The US State Department’s Counselor has urged the Association of Southeast Asian Nations (ASEAN) to engage with Myanmar’s shadow civilian National Unity Government (NUG), as the country’s political crisis cannot be resolved by engaging only with the military regime.
Derek Chollet told the Straits Times newspaper in Singapore that Washington has been urging ASEAN countries that are either not engaging or not visibly engaging to “do more of that” because the US believes it’s very important, particularly due to the junta’s restrictions on anyone engaging with the democratic opposition inside Myanmar.
ASEAN member Myanmar has been in political and economic turmoil since last year’s coup. The regime can’t control the country because of the popular armed resistance movement backed by the NUG.
ASEAN’s Special Envoy for Myanmar visited the country earlier this year, but met only with the regime.
“Engaging with the democratic opposition is critical. You are not going to resolve this by just engaging with the junta,” Derek Chollet told the Straits Times.
The State Department official’s call for more engagement follows last month’s meeting between the NUG and US government officials in Washington on the sidelines of the US-ASEAN summit.
NUG foreign minister Daw Zin Mar Aung also met Malaysia’s Foreign Minister Saifuddin Abdullah, who had called for ASEAN to engage with the NUG prior to the meeting, making Malaysia the first ASEAN member to engage publicly with the NUG. The meeting was slammed by the junta, which was excluded from the US-ASEAN summit for failing to honor the bloc’s peace plan for Myanmar.

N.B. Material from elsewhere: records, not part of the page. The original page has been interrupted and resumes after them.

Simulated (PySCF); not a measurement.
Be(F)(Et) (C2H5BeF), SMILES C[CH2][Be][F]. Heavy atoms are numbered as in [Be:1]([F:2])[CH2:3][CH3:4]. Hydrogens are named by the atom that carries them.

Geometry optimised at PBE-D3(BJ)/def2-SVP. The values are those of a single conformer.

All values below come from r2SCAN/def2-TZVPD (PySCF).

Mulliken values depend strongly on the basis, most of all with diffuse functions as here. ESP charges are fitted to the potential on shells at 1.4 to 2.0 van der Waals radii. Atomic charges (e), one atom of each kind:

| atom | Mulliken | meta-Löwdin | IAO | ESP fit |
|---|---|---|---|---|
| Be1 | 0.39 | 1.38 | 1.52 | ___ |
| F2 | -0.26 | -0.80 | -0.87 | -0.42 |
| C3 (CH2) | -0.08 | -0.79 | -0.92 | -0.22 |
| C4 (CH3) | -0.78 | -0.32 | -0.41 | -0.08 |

Chollet’s call for dialogue between ASEAN and the NUG came before he departed for Thailand, Singapore and Brunei on Tuesday. During his tour, he will focus on the Myanmar crisis, as well as on other bilateral issues, according to the State Department.
In his interview with the Straits Times, the State Department Counselor said that the US has had regular video meetings with the NUG leadership over the last eight or nine months, as well as engaging with them to help build capacity and make them more effective at organizing themselves and delivering for the Myanmar people.
Chollet said that he will be discussing the political pathway forward for Myanmar during his trip to Southeast Asia.
“We seem to be at a political stalemate in terms of getting Myanmar back on the path to democracy… it’s very tough going right now,” he said.
“But that is why we are putting a premium on engaging intensively with ASEAN and others who have an interest in a peaceful and democratic future for Myanmar,” added Chollet.
It’s still unknown how ASEAN will respond to Washington’s call to engage more with the NUG, with the junta opposed to any such engagement as it regards the NUG as a terrorist organization.
The ten-member bloc has been criticized for its failed peace plan for Myanmar, known as the Five-Point Consensus. Adopted in April last year, the Consensus called for the regime to stop violence in the country immediately and to allow the delivery of humanitarian aid.
However, the regime has ignored most of the points in the Consensus, while killing over 1,800 people for their anti-coup activism. It has approved ASEAN to deliver aid, provided it is distributed first to the junta. ASEAN’s agreement to that has been criticized by rights groups, who fear that the regime will use the aid for its own benefit, while neglecting those in need.